Close Encounters of the Unnerving Kind: The Flatwoods Monster

The Flatwoods Monster

Six West Virginia boys aged ten to seventeen observed a UFO descent near the village of Flatwoods at dusk on September 12, 1952. The thing came from the sky like a fireball, landing on a hill that was part of the nearby Fisher farm. The boys dashed to a nearby house and corralled a housewife, Kathleen May, who went with them to the point of impact, where flaming debris littered the ground.
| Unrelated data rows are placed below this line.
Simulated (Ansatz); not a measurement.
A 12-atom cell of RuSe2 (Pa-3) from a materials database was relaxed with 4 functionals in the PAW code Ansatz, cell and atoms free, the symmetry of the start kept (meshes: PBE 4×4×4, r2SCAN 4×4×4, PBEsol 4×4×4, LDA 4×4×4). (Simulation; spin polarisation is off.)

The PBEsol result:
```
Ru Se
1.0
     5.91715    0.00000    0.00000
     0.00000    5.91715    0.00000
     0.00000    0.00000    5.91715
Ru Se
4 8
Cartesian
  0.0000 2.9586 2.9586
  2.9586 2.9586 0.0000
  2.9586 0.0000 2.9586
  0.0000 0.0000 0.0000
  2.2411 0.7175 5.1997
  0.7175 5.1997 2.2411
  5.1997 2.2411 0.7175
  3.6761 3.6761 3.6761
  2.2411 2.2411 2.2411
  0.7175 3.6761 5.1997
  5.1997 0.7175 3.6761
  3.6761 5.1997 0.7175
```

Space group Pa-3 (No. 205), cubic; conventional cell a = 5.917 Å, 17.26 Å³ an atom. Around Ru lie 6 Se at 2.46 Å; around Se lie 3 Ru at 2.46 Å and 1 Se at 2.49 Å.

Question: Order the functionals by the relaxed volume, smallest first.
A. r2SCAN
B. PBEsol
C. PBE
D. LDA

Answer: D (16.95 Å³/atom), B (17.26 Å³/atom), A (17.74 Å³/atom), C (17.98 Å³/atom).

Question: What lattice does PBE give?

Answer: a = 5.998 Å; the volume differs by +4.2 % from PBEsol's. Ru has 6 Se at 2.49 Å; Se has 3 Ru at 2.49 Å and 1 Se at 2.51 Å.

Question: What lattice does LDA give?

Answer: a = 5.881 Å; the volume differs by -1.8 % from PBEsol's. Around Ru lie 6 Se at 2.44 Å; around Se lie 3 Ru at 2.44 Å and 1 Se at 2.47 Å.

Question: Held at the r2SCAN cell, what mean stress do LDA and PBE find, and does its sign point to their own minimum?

A noise caused the group to look up into the trees, where a hissing, shiny-eyed alien perched among the branches. Although a nauseating gas or mist emitted by the debris partially obscured the creature, the boys and Mrs. May were able to make out a heavy, pendulous body with no visible lower limbs, apparently draped in fabric, and with a face shaped like the ace of spades. In a heartbeat, the creature displayed what Mrs. May called “terrible claws,” before gliding from the tree and toward the startled group. One of the boys dropped his flashlight, and the entire group scattered. Ever after, the creature has been called the Flatwoods Monster. (Because Flatwoods is in West Virginia’s Braxton County, the creature is occasionally referred to as the Braxton County Monster.)

close-encounters-of-the-unnerving-kind-the-flatwoods-monster
Along with five other West Virginians, Eugene Lemon and Kathleen May confronted a hissing, apparently extraterrestrial creature in trees near Flatwoods on September 12, 1952. On September 19, the two traveled to New York to appear as guests on We, the People, a human-interest chat show broadcast nationally by NBC-TV. Here, Lemon and May flank a network artist’s conception of the creature they saw.
Courtesy of Charleston Gazette-Mail

A sheriff’s investigation a day later turned up nothing, but a day after that the editor of the Braxton (WV) Democrat discovered what may have been impact marks on the ground, and a peculiar gummy substance. On assignment from Fate magazine, UFO researcher Gray Barker arrived very soon after the incident, to interview witnesses and take a look at the site. Barker reported that the boys’ sighting coincided with reports from other locals of “illuminated objects in the sky” over a twenty-mile radius.

The Flatwoods case is part of the 1952 “UFO explosion.” That it has not become lost in the plethora of reports from that year marks it as unique.

Admittedly, the narrative has been muddied by published accounts that draw upon—and embellish—earlier ones, and by some discrepancies among the witnesses. In some published accounts, the airborne object gave off a pulsing light, which is easily explained by a nearby trio of airplane beacons with flashing red illumination. Sometimes, all six boys belonged to Mrs. May, when only two, Eddie and Freddie, were hers. In certain retellings the creature’s face is round and red, and topped by a pointed cowl (organic or possibly fabric; regardless, the detail is in line with the more precise “ace of spades” description). Some latter- day chroniclers note a green body that, green or not, ranges from “man-sized” to ten feet tall.

The witnesses’ nausea is consistent among accounts, though historians cannot agree on whether the fumes emanated from debris or from an intact craft.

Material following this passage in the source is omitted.